Multi-DC RAFT extensions

Philip Haynes

unread,

Nov 14, 2016, 8:27:28 PM11/14/16

to raft-dev

Hi,

We are in the process of upgrading a number of our transaction systems to support multiple, global data centres for redundancy, legal and scale reasons.
Now our needs and capabilities are much more modest than Google's. So it looks like we don't need to replicate something as complex as Spanner that requires
Atomic Clocks and a sophisticated Op's / SRE teams and the like.

Rather it looks like we can get what we need through relatively simple extension of our RAFT implementation and that this type of extension would
be relatively generic. My questions are thus:
a) Is anyone else doing something like this and where have you got up to your implementation?
b) Is extending RAFT to support multi-DC of interest to others or do you think it is off topic?
c) Would anyone be interested collaborating in describing such an extension.

Kind Regards,
Philip Haynes
ThreatMetrix Inc

Henrik Ingo

unread,

Nov 15, 2016, 4:18:23 AM11/15/16

to raft...@googlegroups.com

What extensions do you have in mind?

There's no particular reason why Raft couldn't be used in multi-DC
setups as is. Of course, the client will see the additional latency,
and you might want to create optimizations around that.

henrik

> --
> You received this message because you are subscribed to the Google Groups "raft-dev" group.
> To unsubscribe from this group and stop receiving emails from it, send an email to raft-dev+u...@googlegroups.com.
> For more options, visit https://groups.google.com/d/optout.

--
henri...@avoinelama.fi
+358-40-5697354 skype: henrik.ingo irc: hingo
www.openlife.cc

My LinkedIn profile: http://fi.linkedin.com/pub/henrik-ingo/3/232/8a7

Philip Haynes

unread,

Nov 15, 2016, 5:24:26 PM11/15/16

to raft-dev

> Of course, the client will see the additional latency, and you might want to create optimizations around that

Yes - the speed of light is a bummer. A straight cross DC RAFT deployment would increase latency from about 200us to
a best case of 2-300 ms+. A show stopper for us. Furthermore we need to be able to keep processing transactions,
even if the links between DC's are down (e.g. continue to processes EU transactions and US transactions even if
links between the EU and US are down).

Our RAFT cluster processes transactions for different entities (customers). We have a wholesale business model
so the number of entities we worry about is dramatically smaller those with a retail model such Google. Thus,
to simplify our transaction model, entities are constrained perform transactions from one DC at a time
(i.e. a global strong leader) rather than support cross DC transactions.
External consistency is provided from the leader DC and other DC's are updated asynchronously (again contrasting Spanner).
This also means global leader election for an entity is different to local cluster leader election.
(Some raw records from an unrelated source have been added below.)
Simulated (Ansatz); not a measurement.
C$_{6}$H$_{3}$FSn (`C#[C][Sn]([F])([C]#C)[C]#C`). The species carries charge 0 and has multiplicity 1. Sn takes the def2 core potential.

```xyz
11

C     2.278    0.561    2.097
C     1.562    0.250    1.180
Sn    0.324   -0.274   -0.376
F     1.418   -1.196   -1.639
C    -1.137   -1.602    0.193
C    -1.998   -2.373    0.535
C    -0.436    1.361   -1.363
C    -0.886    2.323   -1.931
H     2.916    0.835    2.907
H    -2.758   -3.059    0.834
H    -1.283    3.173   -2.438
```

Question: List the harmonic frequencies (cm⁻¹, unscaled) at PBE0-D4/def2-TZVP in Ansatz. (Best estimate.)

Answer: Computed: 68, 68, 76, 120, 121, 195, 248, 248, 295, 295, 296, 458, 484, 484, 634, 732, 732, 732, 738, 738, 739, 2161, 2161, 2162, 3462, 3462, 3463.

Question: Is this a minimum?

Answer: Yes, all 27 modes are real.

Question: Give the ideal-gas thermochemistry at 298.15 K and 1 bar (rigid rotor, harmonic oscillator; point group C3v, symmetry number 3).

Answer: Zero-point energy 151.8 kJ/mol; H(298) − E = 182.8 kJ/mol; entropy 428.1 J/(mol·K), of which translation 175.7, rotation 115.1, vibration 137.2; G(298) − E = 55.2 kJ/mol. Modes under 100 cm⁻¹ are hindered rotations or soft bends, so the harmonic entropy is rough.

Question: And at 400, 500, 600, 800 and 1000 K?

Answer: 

For operational simplicity, our goal is a single database log rather than every client having their own replicated database.
Current thinking is to introduce a name space into the log index along with a name space log index so irrespective of
where a transaction is done, from the perspective of the namespace, transaction logs are sequential.

To support cross DC replication, further more add the originating DC of a log entry and its remote log-index.

In this way, within a single cluster, with the exception of the additional fields, the protocol is unchanged.

Furthermore, after a bit of design to and fro we are looking to completely separate out cross DC replication.
One design option was to piggy back the replication logic already within the protocol. We decided that
with the strong DC leaders, introducing logic to exclude the foreign remotes from voting for the leader, in the
commit process was too hard. Furthermore, execution of a FSM on commit in a remote DC may have different
logic to a local follower (e.g. a foreign US DC may not have the data needed for a EU transaction due to
data residency requirements).

I hope this provides a sense of the sort of modification we are thinking and that we are going in a
direction in the spirit of protocol.

Henrik Ingo

unread,

Nov 16, 2016, 5:15:30 AM11/16/16

to raft...@googlegroups.com

Hi Philip

Thanks for the additional detail. Seems like you've pretty much
figured out the issues. Thinking of the multi-DC architecture as an
entirely separate layer of replication, with its own elections, etc,
is one approach. What you describe reminds me for example of
Couchbase.

A fundamental truth is that you cannot have your cake and eat it too.
If you want your transactions to be durable against a DC-failure, the
commit time must include the round trip time to another DC. Either you
wait, or you give up on durability. There's just no way around that.
Once we accept this fact, it's easy to reason about solutions one way
or another.

henrik

Oren Eini (Ayende Rahien)

unread,

Nov 16, 2016, 1:01:15 PM11/16/16

to raft...@googlegroups.com

You can't really do that on a single log, and adding a namespace just make the logs harder (no global order in the log).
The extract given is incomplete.